You could consider replacing your 28 Degrees with the
Bankwest Zero Platinum MasterCard, which similarly has no annual fee and no foreign transaction fees on online or overseas purchases.
But it also includes complimentary travel insurance (you'd need to check if the policy suits your requirements), and has none of the 28D's payment shenanigans (i.e. fee to pay via BPay and issues with the online payment portal).
Thanks for that suggestion - probably one of the better suggestions and not just a defeatist 'suck it up' attitude. Some of the other posters are correct in that it would be difficult (but not impossible) to put together a list of Flight Booking Sites that appear to charge in AUD (because they have foreign merchant banks people get 'ambushed' by the Forex fees), two main variables are the card/bank that the customer uses and the flight booking site name and location.
I would think that rather than one person going through every agregator and buying airfares and finding out 'the hard way' - it would be possible to put together a matrix and let contributors on the site populate the data as they book fares on different sites with different cards over time, understand that flight booking sites may change their merchants without notification but at least this way the changes would be picked up fairly quickly. Pretty time consuming to summarize and validate in a matrix but maybe could be looked at by AFF as some sort of value add? Or let a thread run as a sticky over time and then could be summarized and even put in members only? Is this something that people are prepared to pay for?
Seems there is a demand for a "Which flight booking sites disclose/don't disclose their sneaky overseas merchant facilities and enable the Forex fee on credit cards" and a demand for "I want a decent credit card that I can use on overseas web sites without getting whacked by secretive forex fees"
Two different approaches from the flight booking web site end and the customers credit card end.
I have Cba black.
Reasonable free travel insurance ( read PDFs and queried a few things then decided it suited my needs).
Need to activate for best insurance coverage. Again very easy to do.
No travel spend on card required.
I have blocked international transactions on this card (simple to do on site or app).
I have booked through Expedia.com.au. Takes a little time to process as they tried to charge from overseas but this was rejected due to my settings mentioned above. Payment then processed as Australian transaction with no intervention by me.
That was an imaginative solution to the problem - in that case expedia are in the position where they have to accept credit cards and honour the bookings made, but because of the foreign merchant forex shennanigans they then presumably had to run the transaction through an australian merchant bank? Obviously not a solution for everyone, especially if you did want to use the card overseas but a legitimate solution nevertheless....

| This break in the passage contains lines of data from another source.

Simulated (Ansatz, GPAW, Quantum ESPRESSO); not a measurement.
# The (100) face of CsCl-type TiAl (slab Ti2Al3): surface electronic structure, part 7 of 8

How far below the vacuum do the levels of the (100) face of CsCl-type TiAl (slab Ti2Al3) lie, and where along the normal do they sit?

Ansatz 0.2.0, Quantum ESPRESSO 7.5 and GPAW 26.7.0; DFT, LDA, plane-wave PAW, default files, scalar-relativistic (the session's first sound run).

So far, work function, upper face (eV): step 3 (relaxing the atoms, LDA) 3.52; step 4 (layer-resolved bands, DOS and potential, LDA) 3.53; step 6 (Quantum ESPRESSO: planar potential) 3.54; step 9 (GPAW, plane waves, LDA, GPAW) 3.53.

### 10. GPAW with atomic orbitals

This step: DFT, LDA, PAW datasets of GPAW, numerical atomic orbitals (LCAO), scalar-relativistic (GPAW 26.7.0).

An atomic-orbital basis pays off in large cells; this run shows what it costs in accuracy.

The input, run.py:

Short of regulatory intervention, the idea of many customers coming together and sharing information seems a viable method to 'defeat' these undisclosed overseas merchant/forex fee transactions that banks seem to love so much.
Customers sharing information also helps competative tension between the flight booking sites, and provides competative tension between different australian credit card issuers and discourages cartel-like behavior.